Back To Top

[Editorial] Legislative agenda

Lawmakers have work cut out for them

The 19th National Assembly wraps up the first half of its four-year term with a monthlong extraordinary session that started Tuesday.

Thus far the performance of the current Assembly has been disappointing, to say the least. During the past two years, some 9,500 proposals have been submitted to the Assembly, with about 28 percent of them dealt with.

For most of the period, the Assembly has been unable to function properly due to a standoff between the two main parties. To make the first half of their term more productive, legislators will have to work day and night throughout the April session.

The two political parties have pledged to focus on deliberating bills. With the June 4 local elections just two months away, they feel the need to project the image of caring about the lives of ordinary people.

Yet the session is unlikely to progress smoothly. The two parties are expected to clash over almost every legislative proposal, with the most contentious issue likely to be candidate nominations for local elections.

During the 2012 presidential election campaigns, the two parties both pledged to stop nominating candidates for mayors and councils of small cities. But the ruling Saenuri Party has recently declared it would not be constrained by the promise, angering the main opposition party, the New Politics Alliance for Democracy, which has decided to keep its pledge.

On Tuesday, some 20 NPAD lawmakers started an indefinite sit-in at the central hall of the parliamentary building, calling on the ruling party to play fair. Some of the party’s leaders also started a sit-in in a tent set up in front of Seoul City Hall.

Yet the nomination issue should not be allowed to disrupt the Assembly session. It is up to the NPAD to protest the ruling party for reneging on its campaign pledge. But the protest should not hamper legislative activities.

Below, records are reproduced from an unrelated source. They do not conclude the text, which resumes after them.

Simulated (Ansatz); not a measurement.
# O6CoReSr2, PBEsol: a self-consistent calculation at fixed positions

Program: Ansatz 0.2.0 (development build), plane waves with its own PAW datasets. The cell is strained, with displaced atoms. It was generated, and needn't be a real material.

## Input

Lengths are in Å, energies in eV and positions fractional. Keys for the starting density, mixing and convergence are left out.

A key proposal that needs to be approved this month is the government’s pension plan for senior citizens. Last year, the government promised to start paying the benefits this July. For this to happen, the proposal should have been passed in March at the latest. Yet the two parties simply let the deadline pass without a deal, disappointing senior citizens. They should reach a compromise without further delay.

Legislators should also push through other important bills, including several economic reform proposals, which have remained in limbo for too long. For instance, proposals on promoting tourism, shortening working hours and protecting financial consumers need to be enacted promptly.

To make the National Assembly more productive, ruling party floor leader Choi Kyoung-hwan has openly called for revision of the present National Assembly Act.

The present act requires a three-fifths majority to bring legislative bills from standing committees to the plenary. This requirement was intended to eliminate brawls among lawmakers. But the main opposition party has frequently relied on it to stymie the ruling party’s initiatives.

To address the problem, Choi proposed a fast-track mechanism in which non-controversial bills would be designated as “green light bills” and sent to the plenary session promptly.

The main opposition party is unlikely to accept Choi’s proposal. But it deserves consideration. The party needs to put itself in its rival’s position. Had it been the ruling party, it would probably have come up with a similar proposal.